If you've ever considered applying to law school, or know someone who has, then you've likely heard of the LSAT. The Law School Admission Test goes hand in hand with acceptance into a graduate law degree program. However, that relationship is now being challenged by some of the top law schools in the United States.
As of fall 2017, Harvard, Georgetown and Northwestern no longer require the LSAT for acceptance into their law school programs. Their decisions follow that of the University of Arizona, which became the first American Bar Association (ABA) law school to accept the Graduate Record Examination, or GRE, in 2016. Potentially dozens of other schools are now considering it, and this could lead to widespread changes in law school admissions. The Educational Testing Service, which produces the GRE, is working with 14 law schools on validity studies to show the reliability of the GRE for law school admissions. ETS is also working on a national study.
Predicting Applicant Success
Admission tests are used to predict the success of applicants during their first year of graduate school, but whether that test must be the LSAT is open for debate. The ABA guidelines state, "A law school that uses an admission test other than the Law School Admission Test sponsored by the Law School Admission Council shall demonstrate that such other test is a valid and reliable test to assist the school in assessing an applicant's capability to satisfactorily complete the school's program of legal education."
After reviewing the results of a December 2015 study by Educational Testing Service (ETS), the University of Arizona discovered that, for students in Arizona Law's Juris Doctor program, performance on the GRE was a valid and reliable predictor of students' first-term law school grades. Similar studies on the efficacy of the GRE conducted by Georgetown, Harvard and Northwestern also were done to comply with ABA admission standards, which require law schools to either use the LSAT or another test the law school has determined to have "validity" in predicting student success.

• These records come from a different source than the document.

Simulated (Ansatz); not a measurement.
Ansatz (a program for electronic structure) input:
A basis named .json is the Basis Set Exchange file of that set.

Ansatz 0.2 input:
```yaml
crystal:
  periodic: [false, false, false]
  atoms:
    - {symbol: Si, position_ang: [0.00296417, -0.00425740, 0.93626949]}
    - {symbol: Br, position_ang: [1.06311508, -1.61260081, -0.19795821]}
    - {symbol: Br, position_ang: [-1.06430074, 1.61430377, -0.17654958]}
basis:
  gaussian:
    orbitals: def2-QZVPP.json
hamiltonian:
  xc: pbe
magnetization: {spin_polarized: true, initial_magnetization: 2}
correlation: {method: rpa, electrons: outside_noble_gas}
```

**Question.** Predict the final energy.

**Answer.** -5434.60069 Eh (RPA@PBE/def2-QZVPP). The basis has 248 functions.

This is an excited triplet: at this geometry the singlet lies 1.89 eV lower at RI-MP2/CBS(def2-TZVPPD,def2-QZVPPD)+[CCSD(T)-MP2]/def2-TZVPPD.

Making Tests More Accessible
Adding to its appeal for applicants, GRE testing is more readily available than LSAT testing. Commonly, LSAT testing is offered only four times a year. In contrast, GRE test dates are scheduled more often — the computerized test is available nearly every day, although there are restrictions on how often a student may repeat the test.
Having one admission test as a point of access to graduate degrees may attract potential students with expertise in wide-ranging areas, from technology to journalism. Many students already have taken the GRE for graduate school in another discipline, so adding the LSAT for law school admission means extra expense — and an additional barrier, said Marc L. Miller, a dean at the University of Arizona, in an interview with Bloomberg Law.
"We believe that law schools and the legal profession need a greater number of high-quality applicants with the widest range of life, educational and professional backgrounds," Miller said. "Having only one admissions test as an access point automatically reduces that number and puts us out of line with every other profession and academic discipline, none of whose regulators require any standardized test for admission, much less a single test."
Changing the Rules
It may seem as though the tide is turning, with an increasing number of law schools allowing the GRE in place of the LSAT. However, the ABA is considering a rules change that would permit law schools to use alternatives to the LSAT only if the ABA has determined the validity of the alternative test. As of December 2017, the ABA has only done so with the GRE. The idea is getting pushback from law school deans who don't want their admission options limited, but Law School Admission Council (LSAC), the organization that administers the LSAT, is holding fast.
"We believe in innovation and experimentation and certainly anything that would open access and improve legal education and the profession," said Kellye Y. Testy, president and CEO of LSAC, in the journal Inside Higher Ed. "But we are concerned with how quickly schools are jumping to the GRE without any reliable studies of what it means."
Testy also voiced concerned that the validity studies cited by law schools accepting the GRE are too small to deliver widespread data. "We would like them to take a little more time to study what this means," she added.
As the controversy grows, support for the GRE as an LSAT replacement may grow, too.
"For me, the interesting question is whether accepting the GRE would attract a different pool of applicants — more racially and ethnically diverse — or students with different skill sets, experiences or expertise," said Catherine Christopher, assistant law professor at Texas Tech University School of Law in an interview with the American Bar Association Journal. "I think communities benefit tremendously when their lawyers and law students reflect the characteristics of the population as a whole."